Such is the reality for Israelis who do business with Arab countries such as Saudi Arabia and the Gulf states, which pay lip service to the Arab boycott of Israel. Business relationships and security cooperation are growing among these countries — all of which share concerns about Iran, the Islamic State and other destabilizing forces in the region.

According to most reports, it is the lack of a solution to the Palestinian issue that keeps Muslim countries from acknowledging the growing interactions with the Jewish state. But something will have to give sooner or later, with or without an Israeli-Palestinian agreement. Indeed, according to Businessweek: “The volume and range of Israeli activity in at least six Gulf countries is getting hard to hide. One Israeli entrepreneur set up companies in Europe and the U.S. that installed more than $6 billion in security infrastructure for the United Arab Emirates, using Israeli engineers.”

What is amazing is the alternate reality in which these relationships exist. Thus, in documenting the Businessweek story, for example, reporters received an email statement from a source in Riyadh, the Saudi capital, “denying any trade links between Israel and Saudi Arabia.” The statement then went on to add that only countries with a “friendly” trade agreement could do business with the kingdom — implying that since Israel does not have a friendly relationship with the kingdom, any such cooperation would be impossible. Given the overwhelming evidence of multiple economic and political interactions, who do these guys think they are fooling?

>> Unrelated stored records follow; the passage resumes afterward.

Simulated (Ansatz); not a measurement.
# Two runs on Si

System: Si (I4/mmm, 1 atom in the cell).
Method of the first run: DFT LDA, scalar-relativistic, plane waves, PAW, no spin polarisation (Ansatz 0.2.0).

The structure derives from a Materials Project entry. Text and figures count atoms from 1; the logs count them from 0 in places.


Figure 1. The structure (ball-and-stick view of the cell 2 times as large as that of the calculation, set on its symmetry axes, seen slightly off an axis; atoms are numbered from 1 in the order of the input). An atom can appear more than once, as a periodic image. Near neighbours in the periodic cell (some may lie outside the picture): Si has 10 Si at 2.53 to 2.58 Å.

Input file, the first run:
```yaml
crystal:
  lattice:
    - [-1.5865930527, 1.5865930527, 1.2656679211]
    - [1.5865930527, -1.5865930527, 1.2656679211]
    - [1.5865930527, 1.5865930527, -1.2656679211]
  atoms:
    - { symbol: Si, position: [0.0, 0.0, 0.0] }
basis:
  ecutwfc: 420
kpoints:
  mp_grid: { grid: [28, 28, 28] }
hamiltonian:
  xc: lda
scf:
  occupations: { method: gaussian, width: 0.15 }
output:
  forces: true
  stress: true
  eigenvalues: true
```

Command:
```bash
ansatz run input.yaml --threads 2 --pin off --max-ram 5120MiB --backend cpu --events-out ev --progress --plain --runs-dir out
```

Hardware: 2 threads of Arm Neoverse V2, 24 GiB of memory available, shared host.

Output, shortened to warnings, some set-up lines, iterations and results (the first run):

One way of looking at the current state of affairs is to marvel at just how ingrained Israeli companies and technologies are in their layered dealings in the wider Middle East — this in spite of a boycott stretching back decades. But before anyone pats themselves on the back, it is important to recognize that the fact that Arab states are continuing the charade of the boycott means that there is a way to go to bring relationships in the region into some semblance of normalcy. It is time to get that done. It is way beyond time for Israel’s neighbors to call a spade a spade, stop the hateful rhetoric of seeking to delegitimize Israel, and use the reality of increased commerce, cooperation and areas of mutual interest to bury the hatchet.